At the Lambeth stoneware studio, Tinworth also produced series of portly kids playing and anthropomorphic animals in high-fired salt-glaze stoneware. He made at least 40 different five-inch-tall stoneware figurines of boys playing music, called Merry Musicians.

Another designer, John Broad, modeled salt-glaze stoneware and terracotta figurines of royalty, military men, and classical-style maidens. In the early 1900s, he produced figurines honoring current events such as the Boer War, the death of Queen Victoria, and Admiral Horatio Nelson’s centennial. Broad and his colleague Mark Marshall also produced some stylish “fair ladies” in white bisque.

Tinworth, Broad, and Marshall mentored Leslie Harradine, a young sculptor who joined the studio in 1902. Unlike his co-workers, Harradine had no interest in making vases. After his training in the city, Harradine moved to the country, where he created soldiers, farm workers, and pretty ladies out of slip-cast stoneware for small runs. He also created a series of stoneware figurines based on Charles Dickens characters in time for the centennial of the author’s birth in 1912.

Doulton & Co. expanded in 1877, taking over a porcelain factory in Burslem at Stoke-on-Trent and delving into the world of fine bone china. In 1889, Doulton recruited Royal Worcester modeler Charles Noke to design art vases for exhibitions. Soon, Noke, who became the factory’s chief designer, was producing figures. His figural pieces were as tall as 20 inches, made of ivory bone china with gilt decor...

Noke was a fan of theater, so his first figure in 1892 was inspired by the play, “Doctor Faustus.” One side showed Henry Irving as Mephistopheles, and other showed Ellen Terry as Marguerite. This popular acting duo was often the subject of Noke’s work. By the end of the century, Noke had come up with 25 figural designs; 21 that were freestanding, and four that hung on the wall. These are known as “Vellum” figures, and they are incredibly difficult to find.

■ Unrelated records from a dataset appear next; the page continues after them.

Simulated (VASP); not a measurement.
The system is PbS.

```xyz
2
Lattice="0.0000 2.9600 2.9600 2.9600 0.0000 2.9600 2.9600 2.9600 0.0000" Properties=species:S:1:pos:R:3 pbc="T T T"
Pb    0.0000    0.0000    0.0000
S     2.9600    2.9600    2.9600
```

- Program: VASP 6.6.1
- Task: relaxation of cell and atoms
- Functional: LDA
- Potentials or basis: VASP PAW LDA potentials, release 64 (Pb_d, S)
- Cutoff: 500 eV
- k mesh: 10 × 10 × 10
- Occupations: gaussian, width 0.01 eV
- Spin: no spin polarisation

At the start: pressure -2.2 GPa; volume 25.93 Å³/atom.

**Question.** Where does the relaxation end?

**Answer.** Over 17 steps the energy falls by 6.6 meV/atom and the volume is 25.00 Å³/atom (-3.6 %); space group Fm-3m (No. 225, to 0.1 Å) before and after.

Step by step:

In 1901, King Edward VII granted the company a Royal Warrant, and its name was changed to Royal Doulton. At the beginning of the 20th century, Noke, working with Burslem painting department chief Harry Nixon, became consumed with Doulton dinnerwares, focusing on new ways to glaze china.

But Noke never gave up on the concept of ceramic figurines in the tradition of 18th century Staffordshire. In 1909, he put a request for well-known sculptors to submit pieces that could be adapted to smaller bone-china figurines. The line was launched in 1913, when King George and Queen Mary toured the Burslem studio. The queen was particularly taken with a Charles Vyse figure of a small boy in pajamas, crying out, “Isn’t he a darling!”

The figure was then named Darling, and Noke gave it the first number in the collection, HN1. (The HN numbering system was named after Harry Nixon, and it is still used by Doulton for its figures to this day.) Darling became the most popular Doulton figure of 1912, and the company sold 148 of them. The first “fair lady” figure of the line was Crinoline (HN8), designed by George Lambert. Only seven of Noke’s own Pedlar Wolf (HN7) were produced, making it a particularly rare find today.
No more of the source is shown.